Kim Jong-un’s state-owned news agency KCNA claimed Trump’s deployment showed “reckless moves for invading” that had now “reached a serious phase”.
It comes after Trump sent the aircraft carrier USS Carl Vinson into the Sea of Japan after several provocative missile launches from Kim’s communist nation.
The US President has warned in recent weeks he would be willing to act alone against the hermit state if China was not willing to put pressure on Kim Jong-un to deescalate his military aggression.
A foreign ministry statement from the North Korean government on KCNA said:
“We will hold the US wholly accountable for the catastrophic consequences to be entailed by its outrageous actions.
“The DPRK is ready to react to any mode of war desired by the US.”
North Korea has carried out its latest missile launch just days before Trump was set scheduled to meet with Chinese leader Xi Jinping.
The launch was just the latest in a string of blasts from North Korea – with the state believed to be trying to equip itself with nuclear weapons.
The USS Carl Vinson is one of 10 active US aircraft carriers, which has more than 60 aircrafts and employees around 5,000 personnel.
Pyongyang has defended its pursuit of nuclear weapons following the US strike on Syria.
Trump’s missile strike on Syria on Friday has been used as justification to build-up its weaponry.
A North Korean foreign military official told Pyongyang mouthpiece KCNA: “Some forces are loud-mouthed that the recent US military attack on Syria is an action of warning us but we are not frightened by it.”
Rex Tillerson has claimed that China agrees that “action has to be taken” regarding North Korea.

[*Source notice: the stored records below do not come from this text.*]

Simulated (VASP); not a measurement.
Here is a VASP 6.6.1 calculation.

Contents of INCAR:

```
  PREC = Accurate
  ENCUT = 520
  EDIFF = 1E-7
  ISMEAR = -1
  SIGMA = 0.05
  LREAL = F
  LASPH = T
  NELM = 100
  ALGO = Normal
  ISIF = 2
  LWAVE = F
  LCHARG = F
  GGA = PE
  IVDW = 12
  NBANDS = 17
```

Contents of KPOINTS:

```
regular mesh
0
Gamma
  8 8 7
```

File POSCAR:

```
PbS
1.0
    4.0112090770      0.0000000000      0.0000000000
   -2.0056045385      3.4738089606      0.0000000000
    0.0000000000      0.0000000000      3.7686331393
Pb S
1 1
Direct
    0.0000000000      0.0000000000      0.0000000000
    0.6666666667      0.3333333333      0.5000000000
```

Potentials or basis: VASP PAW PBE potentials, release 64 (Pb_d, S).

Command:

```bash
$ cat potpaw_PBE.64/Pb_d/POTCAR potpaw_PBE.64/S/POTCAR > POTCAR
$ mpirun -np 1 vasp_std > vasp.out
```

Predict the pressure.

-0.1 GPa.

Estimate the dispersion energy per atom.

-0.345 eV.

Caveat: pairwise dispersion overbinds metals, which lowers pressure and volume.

The US Secretary of State told CBS’s Face the Nation that there had been “extensive discussions around the dangerous situation in North Korea”.
Mr Tillerson said: “President Xi clearly understands, and I think agrees, that the situation has intensified and has reached a certain level of threat that action has to be taken.”
However it comes as reports that China has deployed 150,000 to the North Korean border amid fears citizens could soon be fleeing the reclusive state if the US sends an airstrike.
The Trump administration has been pressuring China to do more to rein in North Korea, which sends the vast majority of its exports to its giant neighbour across the Yellow Sea.
But U.S. Secretary of State Rex Tillerson has said last week’s U.S. military strike against Syria over its alleged use of chemical weapons was a warning to other countries, including North Korea, that “a response is likely” if they pose a danger.
As a U.S. Navy strike group headed to the region in a show of force, China and South Korea agreed on Monday to slap tougher sanctions on North Korea if it carries out nuclear or long-range missile tests, a senior official in Seoul said.
North Korea marks several major anniversaries this month and often marks the occasions with major tests of military hardware.
The dollar fell against the yen in Asian trading this morning, as concerns over tensions with North Korea and Syria weighed on U.S. Treasury yields and offset expectations of U.S. interest rate hikes.
The dollar extended earlier losses against the yen, slipping 0.3 percent to 110.63 Japanese yen, moving further away from its overnight high of 111.57. It remained solidly in the 110.11-112.19 range in which it has traded since late March.
The possibility of some kind of U.S. military action against North Korea in response to its weapons tests gained traction after President Donald Trump ordered missile strikes against Syria last week in retaliation for a chemical weapons attack on civilians by President Bashar al-Assad’s forces.
“The market has become more cautious about Trump’s policies, with attention to increased risks,” said Harumi Taguchi, principal economist at IHS Markit in Tokyo. “The yen is easy to buy in such situations.”
China and South Korea agreed on Monday to impose tougher sanctions on North Korea if it carries out nuclear or long-range missile tests, a senior official in Seoul said, as a U.S. Navy strike group headed to the region in a show of force.
Hong Kong stocks closed at a four-week low on Tuesday geopolitical tensions involving North Korea and the Middle East hurt risk appetites.
The benchmark Hang Seng index dropped 0.7 percent at the close, to 24,088.46, while the Hong Kong China Enterprises Index lost 0.9 percent, to 10,165.98.
Today’s Hang Seng close was the lowest since March 15.